From: Jeff King <peff@peff.net>
To: git@vger.kernel.org
Subject: [PATCH 0/12] reducing resource usage of for_each_alternate_ref
Date: Mon, 23 Jan 2017 19:37:29 -0500 [thread overview]
Message-ID: <20170124003729.j4ygjcgypdq7hceg@sigill.intra.peff.net> (raw)
As I've mentioned before, I have some alternates repositories with
absurd numbers of refs, most of which are duplicates of each other[1].
There are a couple of problems I've seen:
1. the way that for_each_alternate_ref() works has very high peak memory
usage for this case
2. the way that receive-pack de-duplicates the refs has high peak memory
usage
3. we access the alternate refs twice in fetch-pack
This fixes all three, along with a few other minor bugfixes, cleanups,
and optimizations. I've tried to order the series to keep bugfixes and
less-contentious changes near the front.
Just to give some numbers, on my worst-case repository (see [1]), this
drops peak RSS for "git clone --reference" from over 25GB to about 40MB.
Sort of, anyway. You still pay a big CPU and RSS cost on the process in
the alternates repo that accesses packed-refs, but the 25GB came on top
of that. So this is a first pass at the low-hanging fruit.
I'll be the first to admit that this setup is insane. And some of the
optimizations are tradeoffs that help particularly the case where your
refs aren't unique. But for the most part should help _every_ case. And
in the cases where your refs are unique, either you don't have many (so
the tradeoffs are OK) or you have so many that you are pretty much
screwed no matter what (if your fetch is looking at 30 million unique
ref tips, the object storage is your problem, not looking at the refs).
A brief overview of the patches:
[01/12]: for_each_alternate_ref: handle failure from real_pathdup()

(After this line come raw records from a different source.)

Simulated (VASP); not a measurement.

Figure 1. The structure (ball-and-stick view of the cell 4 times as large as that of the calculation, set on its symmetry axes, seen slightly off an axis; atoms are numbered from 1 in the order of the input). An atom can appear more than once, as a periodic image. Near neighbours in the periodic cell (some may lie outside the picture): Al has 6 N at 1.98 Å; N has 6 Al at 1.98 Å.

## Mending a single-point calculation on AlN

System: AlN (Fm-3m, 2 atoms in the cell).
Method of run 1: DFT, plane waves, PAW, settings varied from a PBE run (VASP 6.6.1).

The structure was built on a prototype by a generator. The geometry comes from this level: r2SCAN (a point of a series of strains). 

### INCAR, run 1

[02/12]: for_each_alternate_ref: stop trimming trailing slashes
[03/12]: for_each_alternate_ref: use strbuf for path allocation
Bugfixes and cleanups (the first one is actually a recent-ish
regression).
[04/12]: for_each_alternate_ref: pass name/oid instead of ref struct
[05/12]: for_each_alternate_ref: replace transport code with for-each-ref
[06/12]: clone: disable save_commit_buffer
This gives the 25GB->40MB benefit. There are a bunch of caveats in
patch 05, but I _think_ it's the right direction for the reasons I
outlined there.
[07/12]: fetch-pack: cache results of for_each_alternate_ref
Just running for-each-ref in the giant alternates repo is about a
minute of CPU, plus 10GB heap, and fetch-pack wants to do it twice.
This drops it to once.
[08/12]: add oidset API
[09/12]: receive-pack: use oidset to de-duplicate .have lines
These give another ~12GB RSS improvement when receive-pack looks at
the alternates in my worst-case repo.
This is less tested than the earlier ones, as we've disabled
receive-pack looking at alternates in production (see [1] below).
I just did them for completeness upstream.
[10/12]: receive-pack: fix misleading namespace/.have comment
[11/12]: receive-pack: treat namespace .have lines like alternates
[12/12]: receive-pack: avoid duplicates between our refs and alternates
These are optimizations to avoid more duplicate .have lines, and
should benefit even non-insane cases. As with 8-12, not as well
tested by me.
Makefile | 1 +
builtin/clone.c | 1 +
builtin/receive-pack.c | 41 +++++++++++++++-------------
fetch-pack.c | 48 ++++++++++++++++++++++++++++-----
object.h | 2 +-
oidset.c | 49 ++++++++++++++++++++++++++++++++++
oidset.h | 45 +++++++++++++++++++++++++++++++
t/t5400-send-pack.sh | 38 ++++++++++++++++++++++++++
transport.c | 72 +++++++++++++++++++++++++++++++++++---------------
transport.h | 2 +-
10 files changed, 250 insertions(+), 49 deletions(-)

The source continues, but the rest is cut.